Dia De Los Muertos (Day of the Dead) was celebrated on campus earlier this month with activities for the whole family sponsored by Raices Unidas, the Latinx student organization.
Festivities began with a screening of the film Coco and sugar skull painting, which produced colorful decorations for the second activity: construction of an Ofrenda, or memorial altar, on the skyway level of Helland Center.
Other items, such as pictures, wedding rings, and small objects along with food, candles, cut paper designs and flowers adorned the Ofrenda, celebrating the lives of loved ones who have passed away.
The celebration culminated with a lively party on Nov 1 that included cultural performances from the Mexico-Lindo Folkloric Group, native Aztec dancers and a copal burning ceremony.
Traditional foods such as pan de muerto, bread decorated with bones and skulls made from dough, and champurrado, a traditional corn-based chocolate drink were enjoyed by those in attendance.
Faculty member Alejandro Maya, head of the Spanish Department, was the featured speaker and explained in depth the holiday’s history and symbolism to the guests, and the way other cultural traditions have influenced the holiday over time.
“Day of the Dead is a fusion of European Catholic traditions of the Spanish, with ancient Aztec and Mayan traditions that honored the spirits of departed loved ones,” Maya said.
The iconic Catrina (Elegant Skull) figure, the most recognized symbol of the holiday, was popularized by prominent Mexican painter Diego Rivera, who embellished upon the work of cartoonist Jose Guadalupe Posada.
“[Posada] was very critical of the dictatorship at the time. [They were] trying to emulate the European aristocracy.
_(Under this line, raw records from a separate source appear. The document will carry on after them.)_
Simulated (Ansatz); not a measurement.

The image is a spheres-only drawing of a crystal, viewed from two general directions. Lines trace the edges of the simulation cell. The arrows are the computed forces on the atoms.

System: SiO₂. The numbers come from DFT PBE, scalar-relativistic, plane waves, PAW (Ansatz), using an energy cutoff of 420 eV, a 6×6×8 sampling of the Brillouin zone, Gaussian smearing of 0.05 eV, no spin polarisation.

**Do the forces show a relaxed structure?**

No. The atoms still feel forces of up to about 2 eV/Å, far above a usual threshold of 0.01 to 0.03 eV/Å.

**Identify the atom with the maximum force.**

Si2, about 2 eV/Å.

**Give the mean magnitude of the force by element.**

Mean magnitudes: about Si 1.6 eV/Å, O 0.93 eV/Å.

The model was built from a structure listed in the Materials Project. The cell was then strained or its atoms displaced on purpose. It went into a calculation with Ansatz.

“The cartoonist was trying to depict with the cadavers the idea of living people as being dead inside but trying to show off on the exterior with their European customs.
“It was a critique of the people in the government trying to be something that they were not,” he said.
According to Maya, Posada originally designed the images of cadavers with clothing, having celebrations, going dancing and engaging in everyday lives to depict the idea of death as just another part of life.
“In the Aztec tradition, death doesn’t mark the end of life, but is part of the cycle of life. It is the beginning of another journey,” said Maya.
“Dia De Los Muertos is more than just a celebration and shouldn’t be appropriated to sell products, or to advertise happy hours or fiestas,” said Raices Unidas President Karina Vega Morales.
“It is our heritage. It is not Halloween.”